A young boys’ soccer team looks to improve upon team chemistry

A young boys’ soccer team looks to improve upon team chemistry

Alec Katz '19 takes the ball up the pitch during a game against the Palisades High School Dolphins. Credit: Cameron Stine/Big Red

Following the graduation of both starting senior center backs Cole Fletcher ’15 and Parker Converse ’15, Ethan Blaser ’17 has shifted from his normal position as a defensive center midfielder to a center back for the Boys’ soccer team.

As a three-year varsity player, Blaser has been exposed to many forms of effective leadership. He looked up to center backs Fletcher and Converse, and hoped to emulate their successful partnership.

“I’ve seen the situations and the more situations I see, the better I’ll get,” Blaser said, “Cole and Parker, they were two of the best center backs we ever had. Parker is a bigger, stronger and more technical player while Cole was more athletic and better in the air. They were able to complement each other and their complementary relationship is something I look to build this year.”

Blaser believes that his time playing center back for his club team will help him adapt to his new role this year. Blaser explained that center back is a position where one must both be technically sound with their feet and mind.

“As a center back, you have to know the game more than anyone else on the field,” Blaser said, “You have to be able to adapt to any situation. The more situations you see, the more likely you’ll be able to cope with them.”

Moving to center back adds a new role for blaser as a leader of the team.

“Your role as center back is also to lead your teammates in many situations and that’s very important,” Blaser said, “The games i’ve played center back for my club team have been vital for gaining experience at the position and have served as good learning experiences.”

Team chemistry is an integral part of many successful soccer teams. Blaser thought that the time the team was together at their annual retreat was especially important.

“Everybody on the team respects each other,” Blaser said, “This is very important. The retreat was the best opportunity as a team to really bond and grow chemistry and get to know and understand each other’s tendencies. I think the closer you are off the pitch the closer you are on it.”

Not only was the retreat good for team bonding, but it allowed for the team to develop an identity as well.

Blaser doesn’t think that you should analyze one center backs play. Instead, he believes that the center backs should be evaluated as a pair and should be tested on how they work together in game situations.
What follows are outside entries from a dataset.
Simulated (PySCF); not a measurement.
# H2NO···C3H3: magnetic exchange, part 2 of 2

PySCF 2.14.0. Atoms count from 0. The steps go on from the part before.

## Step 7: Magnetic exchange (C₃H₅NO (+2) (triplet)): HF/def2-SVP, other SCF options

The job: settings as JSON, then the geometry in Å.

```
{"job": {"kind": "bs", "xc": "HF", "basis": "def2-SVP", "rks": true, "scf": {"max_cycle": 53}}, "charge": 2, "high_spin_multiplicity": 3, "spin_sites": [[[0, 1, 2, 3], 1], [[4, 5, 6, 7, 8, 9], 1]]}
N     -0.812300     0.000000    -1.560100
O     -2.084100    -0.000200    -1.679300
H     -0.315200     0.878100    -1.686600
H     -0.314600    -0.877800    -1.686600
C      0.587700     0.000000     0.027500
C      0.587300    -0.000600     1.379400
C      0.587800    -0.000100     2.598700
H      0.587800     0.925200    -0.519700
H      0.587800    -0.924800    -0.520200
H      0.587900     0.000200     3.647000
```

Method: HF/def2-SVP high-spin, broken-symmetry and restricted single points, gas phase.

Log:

“I idolize the partnership between [Nemanja] Vidić and [Rio] Ferdinand of Manchester united and between [Gerard] Piqué and [Carles] Puyol of [FC] Barcelona. Each player complements each other perfectly,” Blaser said.

Despite shifting from his normal position as a defensive holding midfielder, Blaser believes the midfield will mesh well without his presence.

“If all goes to plan, Ill play center back the whole year,” Blaser said, “Maybe if we’re down in a game where we have to rotate personel, I may have to move to a more attacking position. I hold all my trust in our center midfielders that we have already.”

Blaser looks forward to the upcoming season.

“I’m really looking forward to get out there onto the pitch,” Blaser said, “We got a great groups of guys [and] we have a good mixture of youth and experience. We’re looking to build on our great season from last year and hopefully make a nice playoff run and do better than we did last year.”